Relocation: Why we never seem to get there

Mr Allan Young1

1EMM Consulting Pty Ltd, St Leonards, Australia


If you are reading this, you are probably someone with an understanding of coastal processes and the challenges we face when a shoreline migrates towards fixed assets. It is called ‘coastal squeeze’. Our three choices when confronted by coastal squeeze are to protect, accommodate or relocate. You might also be aware that sea level rise will amplify that problem.

Most coastal professionals acknowledge that (a) options to accommodate coastal hazards are OK as a short term response and (b) that protection is a popular longer term response but (c) for various technical, financial or environmental reasons, we cannot protect every asset threatened by an encroaching shoreline or inundation.

Logically, we will therefore need to use relocation strategies in some places, at some time.  Maybe in more places and sooner than you think.

Right now, it is hard to even have the idea of relocation contemplated, let alone actually implement it. Yet if it is to be an essential part of the mix for coastal management, this needs to change.

What is holding us back? Why is the ‘marketplace’ for relocation strategies so unsophisticated? How can we prepare the way for the inevitable solution that nobody particularly wants?

With the benefit of a Churchill Fellowship, Allan Young travelled to the US, Caribbean and UK to get some answers.

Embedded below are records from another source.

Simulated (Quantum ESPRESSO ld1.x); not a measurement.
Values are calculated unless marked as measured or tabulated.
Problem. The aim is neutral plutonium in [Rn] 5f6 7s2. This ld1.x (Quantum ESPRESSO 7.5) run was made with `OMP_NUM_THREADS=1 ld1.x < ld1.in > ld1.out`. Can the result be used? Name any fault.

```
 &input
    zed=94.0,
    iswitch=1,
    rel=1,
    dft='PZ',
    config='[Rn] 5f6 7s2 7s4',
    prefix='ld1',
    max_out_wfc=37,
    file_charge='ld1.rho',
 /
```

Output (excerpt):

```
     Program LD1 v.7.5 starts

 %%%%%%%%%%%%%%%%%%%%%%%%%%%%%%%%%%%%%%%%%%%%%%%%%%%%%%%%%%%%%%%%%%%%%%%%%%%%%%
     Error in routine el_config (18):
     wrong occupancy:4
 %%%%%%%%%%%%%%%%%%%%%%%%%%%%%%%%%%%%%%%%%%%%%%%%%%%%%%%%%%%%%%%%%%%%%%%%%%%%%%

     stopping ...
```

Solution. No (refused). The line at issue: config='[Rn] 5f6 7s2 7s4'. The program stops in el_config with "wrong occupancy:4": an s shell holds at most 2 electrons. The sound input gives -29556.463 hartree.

The presentation will highlight some fundamental steps that will help smooth the way for what we all know will be a difficult journey.


Allan Young is an urban planner with a career background spanning the public and private sector, locally and internationally.

He is currently the Planning Service Leader for EMM Consulting Pty Ltd and previously held senior roles in the NSW Government. He is a coastal planning specialist and his work has been recognised through a Fulbright Scholarship and more recently a Churchill Fellowship. Allan’s research looks at some of the most complex issues confronting coastal managers and then tries to offer some simple practical responses.